Gross fixed capital formation dropped by 2.7 percent, substracting 0.7 percentage points from growth. Private investment fell 0.8 percent, driven by a 1.4 percent decline in dwelling, a 4.9 percent fall in ownership transfer costs and a 1.3 percent drop in non-dwelling construction. Private investment in new buildings detracted 0.3 percentage points from GDP growth, while new engineering and new and used dwellings detracted 0.2 and 0.1 percentage points respectively. Public investment decreased 10.4 percent and detracted 0.5 percentage points from growth, as state and local general government fell 13.0 percent and total national general government declined by 16.8 percent.
Exports of goods and services went up 0.3 percent while imports of goods and services grew at a faster 1.3 percent. Net exports detracted 0.2 percentage points from GDP growth. The change in total inventories was an increase of AUD 1,053 million in seasonally adjusted terms compared to a rise of AUD 435 million in the last quarter, contributing 0.1 percentage points to GDP. This increase was driven by a rise in wholesale trade and retail inventories.

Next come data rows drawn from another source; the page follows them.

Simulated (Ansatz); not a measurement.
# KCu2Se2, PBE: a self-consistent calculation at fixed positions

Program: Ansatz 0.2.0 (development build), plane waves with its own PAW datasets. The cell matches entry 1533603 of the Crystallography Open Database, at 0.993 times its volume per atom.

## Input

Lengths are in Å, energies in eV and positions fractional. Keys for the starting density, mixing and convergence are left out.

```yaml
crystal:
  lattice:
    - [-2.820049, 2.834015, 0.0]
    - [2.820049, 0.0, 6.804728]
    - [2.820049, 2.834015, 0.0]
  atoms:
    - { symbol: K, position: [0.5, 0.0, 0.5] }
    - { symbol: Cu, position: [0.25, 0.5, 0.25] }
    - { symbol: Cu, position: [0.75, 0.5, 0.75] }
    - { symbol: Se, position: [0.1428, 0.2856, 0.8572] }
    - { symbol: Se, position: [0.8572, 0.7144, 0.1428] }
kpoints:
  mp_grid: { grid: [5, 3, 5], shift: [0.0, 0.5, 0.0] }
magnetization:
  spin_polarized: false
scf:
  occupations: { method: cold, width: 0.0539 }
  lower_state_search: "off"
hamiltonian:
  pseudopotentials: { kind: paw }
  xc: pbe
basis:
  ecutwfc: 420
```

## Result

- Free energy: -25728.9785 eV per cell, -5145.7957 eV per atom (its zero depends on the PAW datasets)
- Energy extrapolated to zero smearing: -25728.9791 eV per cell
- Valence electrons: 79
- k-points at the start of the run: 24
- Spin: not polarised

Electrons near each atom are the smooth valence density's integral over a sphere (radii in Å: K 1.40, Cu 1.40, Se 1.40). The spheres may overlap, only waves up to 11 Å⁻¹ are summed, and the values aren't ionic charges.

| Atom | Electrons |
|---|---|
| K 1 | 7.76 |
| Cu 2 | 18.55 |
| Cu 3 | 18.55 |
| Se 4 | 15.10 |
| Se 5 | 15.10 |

In the September quarter, final consumption expenditure grew by 0.3 percent. Household spending rose 0.4 percent, driven by a rise in hotels, cafes and restaurants: +2.2 percent and insurance and other financial services: +1.3 percent. Meanwhile, government expenditure shrank 0.2 percent.
By industry, mining declined by 0.8 percent (due to a drop in exploration and mining support services: -7.2 percent, other mining: -3.1 percent, oil and gas extraction: -1.3 percent and coal mining: -0.5 percent), followed by construction (-3.6 percent, driven by falls in all subdivisions), retail trade (-0.8 percent, due to a drop in food retailing) and rental, hiring and real estate services (-2.4 percent, driven by property operators and real estate services). In contrast, growth was seen in agriculture, forestry and fishing (+7.5 percent, driven primarily by rises in grains, cotton and livestock output) and information media and telecommunications (+1.6 percent, driven by rises in telecommunications and internet services).
Through the year, the economy grew by 1.8 percent, slowing sharply from a 3.3 percent expansion in the June quarter while market estimated a 2.5 percent growth. It was the weakest growth since the third quarter 2009.
Real net national disposable income increased by 0.8 percent quarter-on-quarter, up from a 0.5 percent rise in the June quarter, largely supported by a 4.5 percent increase in terms of trade. The terms of trade experienced its first consecutive quarterly increase since September quarter 2011.